This morning, Debra Anderson who is Alan Kegley’s teacher at Lenoir City High School, posted a very nice and complimentary comment to this weblog that has literally shamed me into getting my act in gear and making this post. She said:
“We wanted to thank you for your articles and all the extended information you provide. Alan Kegley had introduced us to your weblog. The entire class views it daily. Thank you for your insight.”
So I decided to post my response to a regular blog entry rather than posting it, as would be the usual custom, in a comment of my own. First, I have to say “thank you” to Alan for his interest and for taking the initiative to share this site with his fellow classmates. And secondly, I’d like to send out a “hello” to all the class members. I’m pleased that you visit the site daily. Finally, I want to thank Ms. Anderson for her kind words.
Now I need to point out to all of you something that I presume has become obvious to you. Blogging for me has of late turned into a weekly, not a daily, activity, so the fact that you check this site daily must be a disappointment for which I humbly apologize. My new schedule of working from 2 PM till 11 PM at U.S. Cellular has disrupted not only my blogging regularity but also my sleeping schedule. Getting home at 11:30 PM means that I don’t usually get into bed until around 2:00 AM, and I am still adjusting to that routine. Maybe I’ll soon become accustomed to it and get back on a more regular posting schedule here on the blog and your visits won’t be quite as much a disappointment as they may have been up until now.
With that apology out of the way, I would also assert that I maintain this blog mostly for myself so if I am absent from posts for a while that’s just the way it is. I’m not a newspaper columnist who commits to his publisher that he’ll have a column every day. Therefore since I’m my own publisher, I tend to be forgiving to myself when it comes to my occasional absences from activity. There was, of course, no hint of intentional shaming on Ms. Anderson’s part in the comment she made, and I am aware of that, but I wanted to make it clear to the class and to any of the rest of you who visit here regularly that I too occasionally find it disappointing when I visit a favorite blog and find nothing new there. So I know how that feels and hope I’ll do a better job in the future of keeping you informed.

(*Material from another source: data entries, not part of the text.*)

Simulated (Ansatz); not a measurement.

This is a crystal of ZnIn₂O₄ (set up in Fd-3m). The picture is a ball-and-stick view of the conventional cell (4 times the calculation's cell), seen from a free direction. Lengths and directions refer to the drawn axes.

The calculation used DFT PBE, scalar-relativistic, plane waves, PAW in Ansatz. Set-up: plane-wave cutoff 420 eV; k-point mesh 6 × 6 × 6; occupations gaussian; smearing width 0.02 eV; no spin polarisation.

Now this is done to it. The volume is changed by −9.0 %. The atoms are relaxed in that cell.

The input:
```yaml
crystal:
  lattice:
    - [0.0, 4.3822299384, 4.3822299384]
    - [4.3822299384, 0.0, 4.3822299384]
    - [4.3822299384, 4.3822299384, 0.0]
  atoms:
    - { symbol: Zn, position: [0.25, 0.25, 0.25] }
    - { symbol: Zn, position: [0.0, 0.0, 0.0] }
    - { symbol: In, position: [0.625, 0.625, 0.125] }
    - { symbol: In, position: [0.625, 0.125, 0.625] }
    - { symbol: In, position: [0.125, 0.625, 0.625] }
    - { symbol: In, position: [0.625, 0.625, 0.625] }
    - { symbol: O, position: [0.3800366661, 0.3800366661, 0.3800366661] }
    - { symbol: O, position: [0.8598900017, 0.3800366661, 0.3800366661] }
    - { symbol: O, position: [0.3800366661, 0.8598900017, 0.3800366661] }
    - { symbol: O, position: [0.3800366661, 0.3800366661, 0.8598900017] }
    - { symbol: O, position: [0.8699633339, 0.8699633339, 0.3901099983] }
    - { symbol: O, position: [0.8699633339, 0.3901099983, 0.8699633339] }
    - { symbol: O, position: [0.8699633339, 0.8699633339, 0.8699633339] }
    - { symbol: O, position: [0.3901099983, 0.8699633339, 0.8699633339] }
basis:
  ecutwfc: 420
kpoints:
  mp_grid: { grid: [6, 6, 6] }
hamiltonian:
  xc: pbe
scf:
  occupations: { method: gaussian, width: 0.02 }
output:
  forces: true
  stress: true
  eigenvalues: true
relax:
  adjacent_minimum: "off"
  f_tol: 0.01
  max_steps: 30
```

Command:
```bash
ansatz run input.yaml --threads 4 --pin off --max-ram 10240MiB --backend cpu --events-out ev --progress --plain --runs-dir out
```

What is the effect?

Blogging, as with any writing, is an interesting activity. On April 12th of this year, I’ll have completed 3 years of keeping this blog. In that time, I’ve wandered all over the field in trying to determine what the primary focus of this blog is. At times it is a personal journal of activities and events in my family’s life. At times it attempts to comment on various aspects of technology that capture my attention. And at other times it is merely a hodge-podge of random thoughts and ideas. But like a homely baby, it is mine so I love it regardless of what others think of it.
And speaking of blogging, Shel Israel has an interesting post from March 14th in which he indicates that “Technorati is now tracking over 7.8 million weblogs, and 937 million links. ” The growth in this phenomenon has been nothing short of spectacular. In the last 5 months alone, the number of blogs has almost doubled. Anyone can do it, including a school class such as yours Ms. Anderson, and they can do it without any cost. Blogger offers the tools and the hosting space for blogs such as mine for free and is a great place for the new blogger to get into the game without anything more than a willingness to learn and the audacity to think he has something to say. So this is an invitation from me to anyone who meets those criteria to join the ranks and have a go at it. Just follow this link and you too can begin to contribute to the discussion on the Internet. But be warned, creating a blog is like planting a garden. If you don’t tend it often, your neighbors (and on the Internet, the whole world is your neighbor) will walk by it and will see whether you are a good steward of the land or not.
I am hopeful that within the next month or so I’ll soon have a new and for me exciting addition to this blog. I’ve been developing the tools and the skills necessary to start posting an occasional podcast to this blog. So you’ll be able to hear what I have to say rather than just read it. Podcasting is growing on the Internet, if anything, faster than blogging. So because I enjoy playing with these online tools, if for no other reason to see if I can, I’ll soon begin having a podcast for you to listen to. What I am waiting for is for James Prudente, the author of MixCast Live, to announce the availability of his hosting service for users of MCL. As soon as that comes available, I’ll be speaking to you with my very own podcast. So hang in there everybody, there’s more to come.
This article in Wired does a nice job of catching you up on the state of Wikies, and in particular with Wikipedia. If you haven’t yet become familiar with that amazing service, then I recommend you correct that deficiency immediately.
I’ve posted a link to an explanation of how a wiki works previously.
Tivo, the innovation that permits one to time-shift television shows to a more appropriate moment when you have the time to watch them, has, for me, come to the calendar.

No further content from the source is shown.